About Ellipse Perimeter Calculation

What is the Perimeter of an Ellipse?

The perimeter of an ellipse, also known as its circumference, is the distance around the ellipse. Unlike a circle, an ellipse's perimeter doesn't have a simple exact formula and is typically calculated using approximations.

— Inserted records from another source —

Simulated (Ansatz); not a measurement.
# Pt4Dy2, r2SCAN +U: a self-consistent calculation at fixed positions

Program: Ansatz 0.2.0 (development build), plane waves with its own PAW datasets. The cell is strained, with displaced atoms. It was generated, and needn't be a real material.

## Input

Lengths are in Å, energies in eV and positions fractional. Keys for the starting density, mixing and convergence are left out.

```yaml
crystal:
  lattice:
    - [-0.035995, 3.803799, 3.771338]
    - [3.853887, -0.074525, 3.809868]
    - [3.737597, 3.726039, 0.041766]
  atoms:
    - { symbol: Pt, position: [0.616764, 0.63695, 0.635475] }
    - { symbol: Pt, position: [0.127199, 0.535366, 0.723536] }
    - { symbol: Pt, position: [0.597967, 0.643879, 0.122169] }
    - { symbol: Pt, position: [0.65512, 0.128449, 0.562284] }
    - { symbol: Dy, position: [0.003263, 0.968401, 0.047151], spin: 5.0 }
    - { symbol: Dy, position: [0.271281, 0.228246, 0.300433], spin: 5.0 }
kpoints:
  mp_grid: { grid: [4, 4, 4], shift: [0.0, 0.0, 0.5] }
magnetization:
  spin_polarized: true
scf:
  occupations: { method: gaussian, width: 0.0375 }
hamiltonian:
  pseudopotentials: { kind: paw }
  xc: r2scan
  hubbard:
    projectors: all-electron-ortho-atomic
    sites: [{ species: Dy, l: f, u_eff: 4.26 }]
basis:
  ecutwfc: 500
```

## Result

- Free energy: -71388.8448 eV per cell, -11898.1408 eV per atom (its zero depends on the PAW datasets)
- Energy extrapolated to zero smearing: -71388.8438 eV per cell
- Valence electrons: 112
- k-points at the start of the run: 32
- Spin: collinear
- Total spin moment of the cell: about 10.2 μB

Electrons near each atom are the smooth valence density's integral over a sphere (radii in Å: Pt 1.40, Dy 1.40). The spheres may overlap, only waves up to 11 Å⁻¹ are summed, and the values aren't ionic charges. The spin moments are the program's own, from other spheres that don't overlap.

Formula for Ellipse Perimeter

While there's no simple exact formula, a commonly used approximation for the perimeter of an ellipse is:

\[P \approx \pi(a+b)(1 + \frac{3h}{10 + \sqrt{4-3h}})\]

Where:

• \(P\) is the perimeter of the ellipse
• \(a\) is the length of the semi-major axis
• \(b\) is the length of the semi-minor axis
• \(h = (\frac{a-b}{a+b})^2\)
• \(\pi\) (pi) is approximately 3.14159

This formula, known as Ramanujan's approximation, is accurate to within 0.04% for any ellipse.

Calculation Steps

1. Identify the lengths of the semi-major axis (\(a\)) and semi-minor axis (\(b\)) of the ellipse.
2. Calculate \(h = (\frac{a-b}{a+b})^2\).
3. Substitute these values into the formula: \(P \approx \pi(a+b)(1 + \frac{3h}{10 + \sqrt{4-3h}})\).
4. Compute the result to get the approximate perimeter of the ellipse.

Example

Let's calculate the perimeter of an ellipse with a semi-major axis of 5 units and a semi-minor axis of 3 units:

1. Given: \(a = 5\) units, \(b = 3\) units
2. Calculate \(h\):
   \(h = (\frac{5-3}{5+3})^2 = (\frac{1}{4})^2 = 0.0625\)
3. Apply the formula:
   \(P \approx \pi(5+3)(1 + \frac{3(0.0625)}{10 + \sqrt{4-3(0.0625)}})\)
4. Calculate:
   \(P \approx 25.5265\) units

Visual representation:

Therefore, the perimeter of the ellipse is approximately 25.53 units.